Kyle Hanquist wins 2025 AirForce Young Investigator award
Research focuses on how high-temperature air flow affects hypersonic vehicles.

Kyle Hanquist, director of the University of Arizona’s Computational Hypersonics and Nonequilibrium Laboratory, wins his second 2025 Young Investigator award.
The Air Force Office of Scientific Research honored Kyle Hanquist, assistant professor of aerospace and mechanical engineering, with a 2025 Young Investigator Program award. He is studying the effects of hypersonic flight speeds on compliant, or flexible, aircraft structures.
With the three-year, $450,000 grant, Hanquist will determine how high-enthalpy flow – air flow that forces gases to become so hot they create powerful chemical reactions – alters flexible structures. The research is crucial to the development of reusable hypersonic vehicles with flexible structures.
“If you’re flying it multiple times, you have to know how that structure will respond,” he said. “One bad part can take the whole mission down, so you need a clear understanding of how that flow impacts the structure.”
Exploring the unexplored
When a vehicle reaches hypersonic speeds – defined as velocities at or above Mach 5, or five times the speed of sound – it undergoes extremely high temperatures and pressure, which is difficult to simulate in a lab setting.
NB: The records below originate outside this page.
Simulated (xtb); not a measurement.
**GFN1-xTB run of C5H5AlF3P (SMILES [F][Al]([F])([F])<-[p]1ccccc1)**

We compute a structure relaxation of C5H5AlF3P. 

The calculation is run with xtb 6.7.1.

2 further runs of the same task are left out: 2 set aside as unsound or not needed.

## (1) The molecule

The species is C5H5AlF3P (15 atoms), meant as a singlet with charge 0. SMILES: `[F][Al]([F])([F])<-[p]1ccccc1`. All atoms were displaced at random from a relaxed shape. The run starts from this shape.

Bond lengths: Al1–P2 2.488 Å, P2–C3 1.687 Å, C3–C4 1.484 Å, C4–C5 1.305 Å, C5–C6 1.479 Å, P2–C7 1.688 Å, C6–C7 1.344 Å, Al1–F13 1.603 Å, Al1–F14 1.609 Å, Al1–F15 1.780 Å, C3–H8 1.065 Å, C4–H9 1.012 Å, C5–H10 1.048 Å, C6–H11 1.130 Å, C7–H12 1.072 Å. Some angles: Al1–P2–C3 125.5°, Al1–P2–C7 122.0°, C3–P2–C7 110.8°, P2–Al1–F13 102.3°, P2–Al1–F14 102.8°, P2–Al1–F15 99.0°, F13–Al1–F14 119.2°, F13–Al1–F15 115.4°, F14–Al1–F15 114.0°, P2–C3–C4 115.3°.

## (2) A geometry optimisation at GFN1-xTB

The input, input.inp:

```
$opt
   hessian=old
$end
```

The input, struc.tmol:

“To see how a structure responds, you need to have a long duration of air flow. It can't just be a shock tube where it goes by in a microsecond,” said Hanquist. “There are facilities that can do those high flow speeds, but they can’t generate the high temperatures, so you’re missing a key component.”
Hanquist combines theoretical and computational techniques to build models that simulate intense heat and air flow speeds.
Rising star status
The Air Force YIP awards are highly competitive and support early-career scientists and engineers who have demonstrated outstanding potential in conducting research aligned with Air Force and Space Force missions.
This is the second YIP award for Hanquist in 2025. In April, the Office of Naval Research granted him a three-year, $750,000 grant to learn more about the use of plasmas in managing heat on aircraft surfaces.
“Kyle has been one of our most productive and successful junior faculty members, and he is on his way to stardom in his field,” said Farzad Mashayek, professor and head of the Department of Aerospace and Mechanical Engineering. “Receiving not just one but two YIP awards in the same cycle is rare and truly impressive.”
Hanquist joined the University of Arizona in the fall of 2019 after earning a doctoral degree and completing a postdoctoral fellowship at the University of Michigan.